This is precisely the question I posed to the Edot students yesterday. How can you tell if someone is Jewish? If we can figure out the answer to that question, we can have a good chance of figuring out what it means to be Jewish. We had quite an animated and fruitful discussion each session, during which students shared what they have learned to date at home and at school about Jewish symbols, rites, holidays, food, clothing, music, etc.
We concluded that to be Jewish means to be a member - a citizen, if you will - of the oldest surviving nation on our planet. We conform to the four necessary attributes of a nation - we have a language, a land, laws, and history in common. Because of our very long and unique history, we were forced to live outside of our land - Israel - for almost two millenia (some of us, we will learn, even longer than that!), but we always kept its memory alive in our hearts and minds. We kept our Hebrew language in our prayers, and also integrated it into new languages spoken in Europe, Spain and Portugal, the Middle East and North Africa - Yiddish, Judeo-Spanish (Ladino), and Judeo-Arabic, respectively. And we studied and taught the Torah, which we had written down during the Babylonian Exile, some 2,500 years ago. The Torah is both our national history book (along with succeeding Biblical books in the "Prophets" and "Writings" section of our Hebrew Bible) and our constitution. What we refer to as commandments, are the laws of our nation.
We looked at our holidays and religious rites, and saw that each was developed very carefully by the Talmudic era Rabbis, to keep our national memory and pride alive. We concluded our discussion by having the students share what they thought we should study in JQuest in order to ensure that a new generation will learn enough about our nation to transmit the memory and pride of our roots to a new generation after them. We should, the students said, study Hebrew, Jewish history, the geography of Israel, and learn the important laws.
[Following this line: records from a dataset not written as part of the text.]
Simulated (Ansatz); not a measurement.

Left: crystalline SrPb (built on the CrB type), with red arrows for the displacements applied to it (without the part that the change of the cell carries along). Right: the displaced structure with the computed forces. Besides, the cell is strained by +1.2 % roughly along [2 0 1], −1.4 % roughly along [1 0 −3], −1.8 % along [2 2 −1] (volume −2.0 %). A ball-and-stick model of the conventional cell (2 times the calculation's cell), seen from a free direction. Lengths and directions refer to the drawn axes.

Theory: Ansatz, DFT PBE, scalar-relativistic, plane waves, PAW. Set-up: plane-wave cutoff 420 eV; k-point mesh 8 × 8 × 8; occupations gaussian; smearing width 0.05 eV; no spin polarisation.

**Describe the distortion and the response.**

This is precisely what I intend to share with them, as my teachers and parents shared with me. Am Yisrael Chai - the Nation of Israel lives!
There were lots of ideas to share about how you can tell if someone is Jewish... |
...which a TA each session wrote on the board as they were shared. |
What should we learn in JQuest this year to help us be good citizens of the Jewish nation? Hebrew was the first subject that came up. And so we began our Hebrew studies for this school year with a review of the Hebrew Through Movement program vocabulary. Almost all the students were familiar with the program from last year, and what a wonderful surprise for me to realize that they had all remembered so much of the foundational vocabulary.